Shakespeare-Inspired Characters, Meet Gord

Riffs on Shakespeare: High Gravel Blind
The Stratford Festival
The National Post

Stratford has its new Studio space, backing on to the proscenium Avon Theatre. Its stage is a full-size replica of the Festival Theatre platform -- steps, balcony and all -- but its black-box auditorium is much smaller, seating only 250. The theatre is intended for the unveiling of new plays and the investigation of unfamiliar old ones. This opening season is devoted entirely to new work, mainly short pieces presented in a series of three double bills .The first of these opened on Saturday.

"It is a wise father that knows his own child": that, reversing the usual proverb, was the conclusion of Launcelot Gobbo, the clown of The Merchant of Venice, after comically announcing his own death to the father who, "being more than sand-blind, high-gravel blind," had failed to recognize him. Paul Dunn, who was last season's Launcelot at Stratford, has written his own ingenious variation on this unlovable jest and called it High Gravel Blind.

His Launcelot, commonly known as Lance, is a Montreal ex- squeegee kid currently sharing an apartment, though not a bed, with Jessica, who makes something of a living as an artist -- more of one, anyway, than Lance, who is flunking bartender's school. Determined to better himself, Lance, to Jessica's unreconstructed Bohemian horror, puts on a three-piece suit and goes out in search of work. Or he would, if he didn't suddenly have visitors. At the door are Gord, the father who abandoned him as a child and has now come from Calgary to seek him out, and Margery, a born-again Christian and Gord's new wife.

Gord is the only character not to be named after a Shakespearean counterpart, probably because Shakespeare never told us Old Gobbo's first name. Jessica was of course the daughter of Launcelot Gobbo's employer Shylock, and Margery was the name of Old Gobbo's offstage wife. To complete the symmetry, Richard Monette, who directed Dunn in The Merchant, directs his play here, and does an excellent job. The play, though, is no pastiche. It goes off on its own track.

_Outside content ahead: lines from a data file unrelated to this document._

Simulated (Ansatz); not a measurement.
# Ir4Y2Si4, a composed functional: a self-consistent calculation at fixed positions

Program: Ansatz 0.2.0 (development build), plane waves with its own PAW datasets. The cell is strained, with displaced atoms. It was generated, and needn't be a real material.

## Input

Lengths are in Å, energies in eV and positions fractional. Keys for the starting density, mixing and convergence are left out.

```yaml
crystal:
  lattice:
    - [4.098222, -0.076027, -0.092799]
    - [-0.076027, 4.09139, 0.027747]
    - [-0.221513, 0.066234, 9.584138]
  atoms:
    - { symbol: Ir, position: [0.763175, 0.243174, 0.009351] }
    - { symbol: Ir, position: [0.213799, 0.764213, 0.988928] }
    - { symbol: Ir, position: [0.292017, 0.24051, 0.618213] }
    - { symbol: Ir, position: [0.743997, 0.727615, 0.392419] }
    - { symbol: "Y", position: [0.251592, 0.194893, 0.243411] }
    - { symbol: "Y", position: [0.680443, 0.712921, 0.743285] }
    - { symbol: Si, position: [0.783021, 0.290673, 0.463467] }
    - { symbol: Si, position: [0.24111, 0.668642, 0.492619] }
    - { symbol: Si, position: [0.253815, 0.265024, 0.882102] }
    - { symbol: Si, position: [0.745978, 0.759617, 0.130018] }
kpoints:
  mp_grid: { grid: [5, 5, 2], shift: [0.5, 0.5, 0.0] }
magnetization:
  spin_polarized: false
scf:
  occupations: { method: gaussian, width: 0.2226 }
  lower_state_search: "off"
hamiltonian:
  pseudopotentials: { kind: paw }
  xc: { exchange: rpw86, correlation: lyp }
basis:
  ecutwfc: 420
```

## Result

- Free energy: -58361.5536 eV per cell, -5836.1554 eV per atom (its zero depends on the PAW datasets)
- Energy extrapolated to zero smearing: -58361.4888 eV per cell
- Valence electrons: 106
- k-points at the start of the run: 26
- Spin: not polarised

Chances are that Gord wouldn't recognize Lance even if he were in his usual gear, but the sober-suited young man he beholds is so unlike the pathetic figure he expected that he is completely thrown. Lance, having gone to unprecedented sartorial lengths to begin a new life, is less inclined than ever to confront his old one. He says that Lance is dead, and that he himself is another roommate called Rob. So the four characters sit down to discuss the departed.

The scenes that introduce the two couples are commonplace, but when the four get together the play combusts, an especially cheering progression for a young author whose previous play (for Theatre Direct) was a monologue. The situation is that of Who's Afraid of Virginia Woolf? -- its last act, anyway -- turned inside out; instead of an imaginary child being treated as real, we have a real, visible one debated as if he no longer existed. In many ways this is a more interesting situation, and certainly a more poignant one.

Booze flows less freely than in Virginia Woolf, since Gord is a recovering alcoholic who has reached the apologizing stage. He has a lot to apologize for, and Stephen Ouimette's tight-reined performance turns out to be the play's motor. Cunning games are played with our sympathies. We are inclined to be on Gord's side since he is on alien on bewildering turf, and a cruel trick is being played on him. But we come to see that Lance may have reasons other than fear and selfishness not to acknowledge this particular parent, who explodes internally at the realization, never quite articulated, that his son is/was homosexual. Nor can we ever be quite sure how close Gord may be to proving the wise father and knowing his own child and how much he too may be playing a self- protective game. (There is a running metaphor about clothes making the man; Lance is the creature of his own new suit, and Jessica, professionally, makes masks.)

Part of us wants to see a reunion between father and son; another part dreads a resolution so potentially sentimental. How it actually turns out I must not say, but I can promise that the ending is honest. Most of the play's comedy resides in Chick Reid's bustling Marg; Lance and Jess are well handled by Damien Atkins and Kimwun Perehinec.